Lewis & Clark explores meaning
By Cari Hachmann/The Portland Observer
“Multiculturalism is dead,” a recent statement made by German Chancellor Angela Merkell, prompted a debate at Lewis and Clark College’s eighth annual Ray
Warren Multicultural Symposium, where experts from Portland and beyond considered the theme, the Miseducation of Multiculturalism.
The weekend symposium opened with an art exhibition, Multiculturalism: Defined, featuring various works by artists who reflected on what multiculturalism means and lent an understanding of culture that transcends semantics and hermeneutics.
“We realized that to understand how we have been ‘miseducated,’ we must first achieve a fundamental understanding of what multiculturalism really means,” read a statement by Lewis and Clark art curators Megan Sadler and Kyle Yoshioka.
Too often, multiculturalism is connoted exclusively with race and ethnicity, when really the concept can encompass far more, including issues of class, religion, sexual orientation, and many others, they said.

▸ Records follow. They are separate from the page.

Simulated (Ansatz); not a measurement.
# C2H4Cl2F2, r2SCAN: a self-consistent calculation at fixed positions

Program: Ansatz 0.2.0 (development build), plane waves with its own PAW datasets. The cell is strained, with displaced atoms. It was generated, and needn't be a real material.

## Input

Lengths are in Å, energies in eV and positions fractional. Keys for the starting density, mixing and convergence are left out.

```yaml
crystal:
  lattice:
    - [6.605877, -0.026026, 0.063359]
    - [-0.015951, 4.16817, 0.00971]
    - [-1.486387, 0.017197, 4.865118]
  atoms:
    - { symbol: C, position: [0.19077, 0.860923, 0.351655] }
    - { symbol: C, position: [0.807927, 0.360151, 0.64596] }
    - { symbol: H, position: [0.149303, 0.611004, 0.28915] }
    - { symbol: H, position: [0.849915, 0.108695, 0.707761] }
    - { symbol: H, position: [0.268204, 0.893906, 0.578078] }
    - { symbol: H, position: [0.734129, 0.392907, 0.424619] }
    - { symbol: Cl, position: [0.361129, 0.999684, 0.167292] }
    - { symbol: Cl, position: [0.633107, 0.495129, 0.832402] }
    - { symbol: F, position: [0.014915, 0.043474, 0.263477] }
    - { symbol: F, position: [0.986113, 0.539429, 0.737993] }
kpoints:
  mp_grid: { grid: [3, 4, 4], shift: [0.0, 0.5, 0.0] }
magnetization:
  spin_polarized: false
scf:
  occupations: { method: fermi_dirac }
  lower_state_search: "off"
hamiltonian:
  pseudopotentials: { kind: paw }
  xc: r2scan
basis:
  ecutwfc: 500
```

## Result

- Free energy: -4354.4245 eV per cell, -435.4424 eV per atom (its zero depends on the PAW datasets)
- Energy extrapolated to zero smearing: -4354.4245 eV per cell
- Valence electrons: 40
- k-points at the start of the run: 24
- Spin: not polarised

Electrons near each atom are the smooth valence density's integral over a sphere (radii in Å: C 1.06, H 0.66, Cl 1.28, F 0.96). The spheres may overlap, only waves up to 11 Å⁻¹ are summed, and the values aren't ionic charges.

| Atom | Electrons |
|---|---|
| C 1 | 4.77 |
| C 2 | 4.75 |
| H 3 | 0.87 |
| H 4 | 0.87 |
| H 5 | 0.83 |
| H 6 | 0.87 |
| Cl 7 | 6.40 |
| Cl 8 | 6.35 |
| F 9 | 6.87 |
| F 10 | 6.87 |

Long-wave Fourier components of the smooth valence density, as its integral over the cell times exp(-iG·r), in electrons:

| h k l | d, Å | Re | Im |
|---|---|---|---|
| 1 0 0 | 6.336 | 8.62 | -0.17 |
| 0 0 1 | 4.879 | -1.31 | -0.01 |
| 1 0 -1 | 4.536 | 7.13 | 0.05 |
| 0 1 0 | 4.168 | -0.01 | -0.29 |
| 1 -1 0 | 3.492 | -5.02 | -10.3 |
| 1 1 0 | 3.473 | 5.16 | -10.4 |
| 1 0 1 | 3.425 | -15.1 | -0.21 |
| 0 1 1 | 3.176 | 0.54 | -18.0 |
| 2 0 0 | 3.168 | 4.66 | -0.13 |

Artists challenged the notion of multiculturalism with drawings, photographs, music, creative displays, performance, and more.
Sokhun Keo expressed the melding and evolution of culture with a crate of Cambodian albums and an American record player for participants to play. According to his artist’s statement, Keo doesn’t identify himself as distinctly as Cambodian, American or even Cambodian-American.
“Cambodian-American culture does not exist. Instead a multi-culture or hybrid culture exists,” he said. “To say that I am Cambodian-American must mean that I am authentically Cambodian and American simultaneously, which is impossible.”
While some artists’ work revealed the complexities of multiple identities and ethnic origins, others expressed what it’s like to grow up solely with U.S. traditions.
In her artwork, Camille Shumann conveys a lack or weakening of American culture that has impelled her to explore and absorb other cultures.
In Self Portrait: Ramblin, Shumann etches a portrait of herself in black and white, detailing the countours of her face and hair with eye-popping patterns that reflect her travels; flowery motifs from Barcelona, little llamas from Peru, and piles of seaweed from the Oregon Coast.
“I always find myself slightly under whelmed with the culture that has surrounded me growing up, creating a deep curiosity for other cultures throughout the world,” she said in an artists’ statement.
A triangular display of blank flags hoisted on the wall was Brennan Broome and Chloe Womack’s interpretation of what it meant to belong to a place, culture, and country, and then have that identity removed, “Who does such a flag represent?” read their artist statement, “What does it stand for?”
In another project about identity, Liam O’Conner displayed a series of portraits of subjects from a wide range of backgrounds –France, Malaysia, Poland, South Korea, etc.—all wearing the same latex mask.
Disturbing to the ignorant eye, each face appeared deformed. Covered by a second-skin plastering with mouths agape, the personal and cultural identity of the individual is obscured.
“This distortion plays with the idea that identity is something that is only skin deep,” said O’Conner in his artist statement.
Unlike other displays, in Male Identified, male-performer Takahiro Yakamoto used facial and bodily gestures in a sequence of movements to deconstruct the nuances of maleness.
In 15 minutes, Yakamoto tests the unease of the sitting crowd’s perception towards artistic self expression. Silently and slowly, with only a white square mat and a white chair as props, he moves frame by frame, from fully clothed to naked three times.
Often, his work explores the dynamic communication among the work itself, the viewer, the location, the time, and the performer. Performance and sculpture allow him to explore the intricacies and simplicities of human communication in everyday life.
“This approach allows the performer to become a mirror, in a post-modern sense,” said Yakamoto. Inviting the viewers to reflect upon their own self-perception and contemplate the idea of gender and criteria for ‘normal’”.